Commentators have pointed to any number of precipitate factors for the Tories’ monumental failure, including public anger at Theresa May’s call for an early election in the first place, her poor skills on the stump and avoidance of debates, the fiasco of the “dementia tax,” Corbyn’s unexpectedly strong campaign skills, and so forth. But I am always inclined to look deeper.

It strikes me as wildly implausible that the British people were, as of a few weeks ago, solidly behind Red Toryism, and are now suddenly enamored of 1980s-vintage Socialism. These wild swings are evidence, rather, of how shallowly held any such beliefs are, and how restless the public is for someone who can speak to their anxieties in a language of confidence. In that sense, I suspect May’s original theme was pretty correct as an expression of what the British people want, and the problem is that confidence collapsed that she could deliver it. But a few slips and mistakes would not cause a collapse of confidence of this magnitude and rapidity if that confidence were not itself shallow in the first place.
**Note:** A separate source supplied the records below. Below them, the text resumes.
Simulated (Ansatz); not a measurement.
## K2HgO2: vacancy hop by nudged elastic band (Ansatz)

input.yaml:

That lack of confidence is pervasive, and it’s due to the fact that nobody, left, right or center, really has an answer for the deep forces ripping apart the fabric of Western societies. The rise of hundreds of millions of Asians into the middle class, the huge increase in migration from South to North, the severing of cultural and economic ties between city and countryside — these trends are stronger than individual states, and simply declaring yourself against them or their effects is not the same as having a response.

Of course, that doesn’t mean that there aren’t useful meliorist responses on offer — and perhaps the left, or the right, or the center is right about what those responses ought to be in this or that case. Nor are the deeper philosophical differences between left and right irrelevant. But debates take place on the grounds of meliorism when confidence is generally high, and debates take place on the grounds of deep philosophical differences when society is divided on what direction to go, and neither case, it seems to me, describes our moment particularly well, when we are not so much divided in opinion as in allegiance, and when we have very little confidence that anybody really knows what course to set.

And so: a million mutinies now — and likely another election far too soon.